I worked all day trying to get a zeroth draft of all the plates for my Atlas together for delivery to my editor; I have a deadline today. I got a set of plates together, but I couldn't get it assembled with captions and the partially written text I have into one big document. That is, I failed. I will have to finish on Monday.

2014-02-14

sick kid = research

I had a full day hiding at home and working; I spent it on my Atlas. I got multi-galaxy plates close to fully working and worked on the automatic caption generation. On the multi-galaxy plate issue, one problem is deciding how big to make each image: Galaxies scaled to the same half-light or 90-percent radius look very different when presented at the same exposure time, brightness, and contrast (stretch). One of the points of my Atlas is to present everything in a quantitatively comparable way, so this is a highly relevant issue.

2014-02-12

intensity vs flux bug

I spent some quality time with Ekta Patel tracking down a bug in our visualization of output from The Tractor. In the end it turned out to be a think-o (as many hard-to-find bugs are) in which I had put in some calibration information as if it calibrated flux, when in fact it calibrates intensity. The flux vs intensity issues have got me many times previously, so I might learn it some day. As my loyal reader knows (from this and this, for example) I feel very strongly that an astronomical image is a measure of intensity not flux! If you don't know what I mean by that, probably it doesn't matter, but the key idea is that intensity is the thing that is preserved by transparent optics; it is the fundamental quantity.

2014-02-05

weather = research

My trip to Penn State got cancelled for weather, which is bad, not least because Eric Ford (PSU) and I have lots to discuss about getting our exoplanet characterization and discovery software programs funded, and not least because there are many people there with whom I was looking forward to valuable conversations. That said, I just got two days added into my schedule in which I had cancelled all regular meetings. I spent my time today working on my Sloan Atlas of Galaxies project, making mock-ups of some of the plates to check that my sizing, spacing, borders, and so on all make sense.

2014-01-22

weak lensing

I had two telecons today. The first was with Phil Marshall, to discuss my Atlas project, which needs some love and attention. Phil had lots of good ideas for improvements that make it more fun and more useful. In the second I joined a meeting with Marshall's GREAT3 team, which is getting ready to compete in the upcoming weak lensing competition. The team includes Lang, who is operating the farm machinery required. We discussed the importance of having an explicit (and good) prior over galaxy shapes, something that team members Schneider (LLNL) and Dawson (LLNL) are working on at the theory level. We also discussed how to parameterize ellipticity. My position is: If you are working at catalog level (which might be a mistake), you want to work with the point estimates (catalog entries) that are closest to having a Gaussian likelihood! This, if you trace it down, ends up being a statement about ellipticity parameterization. All that said, I expect that all methods working at catalog level are (in the end) doomed to failure. The only things I can see working at catalog level are actually more computationally intensive than working at image (pixel) level.

2013-10-02

exoplanet search, large galaxies

I worked on large-galaxy photometry with Patel for part of the day. She is dealing with all our problem cases; we have good photometry for almost any large, isolated galaxy, but something of a mess for some of the cases of overlapping or merging galaxies. Not surprising, but challenging. I am also working on how to present the results: What we find is that with simple, (fairly) rigid galaxy models we get excellent photometry. How to explain that, when the models are too rigid to be "good fits" to the data? It has to do with the fact that you don't have to have a good model to make a good photometric measurement, and the fact that simple models are "interpretable".

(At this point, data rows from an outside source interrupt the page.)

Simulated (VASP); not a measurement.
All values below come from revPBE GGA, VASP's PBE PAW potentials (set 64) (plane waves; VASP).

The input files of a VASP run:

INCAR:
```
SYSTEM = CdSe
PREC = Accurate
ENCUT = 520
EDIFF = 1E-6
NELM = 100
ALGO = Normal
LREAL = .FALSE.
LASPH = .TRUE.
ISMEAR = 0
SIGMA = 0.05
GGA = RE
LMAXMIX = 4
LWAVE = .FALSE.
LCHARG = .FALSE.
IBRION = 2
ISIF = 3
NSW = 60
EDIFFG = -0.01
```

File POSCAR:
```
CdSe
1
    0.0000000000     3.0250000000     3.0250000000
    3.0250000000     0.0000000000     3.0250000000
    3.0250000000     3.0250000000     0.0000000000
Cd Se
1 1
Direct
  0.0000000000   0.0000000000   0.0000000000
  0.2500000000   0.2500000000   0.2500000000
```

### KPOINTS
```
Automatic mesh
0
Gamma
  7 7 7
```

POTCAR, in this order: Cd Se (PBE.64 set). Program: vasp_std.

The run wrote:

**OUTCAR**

In the afternoon, we had a breakthrough in which we realized that Foreman-Mackey's exoplanet search (which he sped up by a factor of 104 on the weekend with sparse linear algebra and code tricks) can be sped up by another large factor by separating it into single-transit hypothesis tests and then hypothesis tests that link the single transits into periodic sets of transits. He may try to implement that tomorrow.

2013-07-30

does the fine-structure constant vary with cosmic time?

For the last two days, NYU undergrads Ekta Patel and David Mykytyn have been doing great work on a range of projects. Patel has been working on visualizing and vetting the galaxies that make up the Sloan Atlas of Galaxies. This takes serious judgement and patience! Mykytyn has been quantitatively comparing the g and r fluxes of time-variable quasars, on a path to making a statistical model for arbitrarily heterogeneous multi-band, multi-epoch quasar photometry.

This morning, Jonathan Whitmore (Swinburne) gave a nice talk about monitoring the fine-structure constant (alpha) as a function of cosmic time using metal-line absorption in quasar spectra. He finds no signal (contrary to some claims in the literature) and has a plausible explanation for some weak claims: The detailed wavelength calibration of the echelle spectrograph he is using seems to be different for the arc calibrations and for the gas-cell (or solar analog) spectra. This might be because the arc illuminates the spectrograph very slightly differently than the astronomical source. He has to build a working model of all this if he wants to improve the precision of the experiments, which all seem to be limited by these kinds of issues at the present day.

It might all sound crazy, but in fact most current models of inflation or the vacuum energy density do generically predict fundamental-constant variations. They aren't that specific about magnitudes of fluctuations within the Hubble Time, but the predictions are there qualitatively.

2013-07-24

undergraduate research

David Mykytyn and Ekta Patel, NYU undergraduates, showed up today for three weeks of sprint in Heidelberg. In addition to whatever Rix and I throw at them, they are working on GALEX calibration and the Sloan Atlas. Mykytyn worked on reformatting some of our GALEX Python code to make it more function based and less script-like. Patel worked on splitting the Sloan Atlas galaxy sample into subsamples by color and intensity.

2013-07-19

Atlas and proposal

Spent the day (in bed, for uninteresting reasons) working on my Atlas and NYU's Moore–Sloan proposal.

2013-04-01

data science

Today we prepared for a site visit by the Sloan and Moore Foundations, who are doing research related to data science and ways in which they could support it in the universities. People from all over the university—many of whom I know well because of our overlapping interests in extracting science from data—got together to figure out what things we want to discuss with the visiting team. One thing I was reminded of in the discussions is that MCMC is a truly cross-cutting tool for data science; it finds a use in every discipline. That makes me even more excited about our various MCMC ideas. Late in the day I worked on my Sloan Atlas of Galaxies. The Sloan Foundation has been pretty important in my scientific life!

2013-03-13

writing, robots

On the subway up to an undisclosed location in the West 70s, I wrote text for my Atlas of Galaxies. At the location, Schiminovich and I discussed next steps in the GALEX Photon Catalog project. We also discussed a proposal that Schiminovich is writing for a balloon-borne instrument that deals with variable conditions by making non-trivial decisions in real time in response to real-time measurements of transparency, sky brightness, and field-of-view (which can be hard to control on balloons). Obviously, a custom-built on-board lightweight implementation of Astrometry.net would be useful!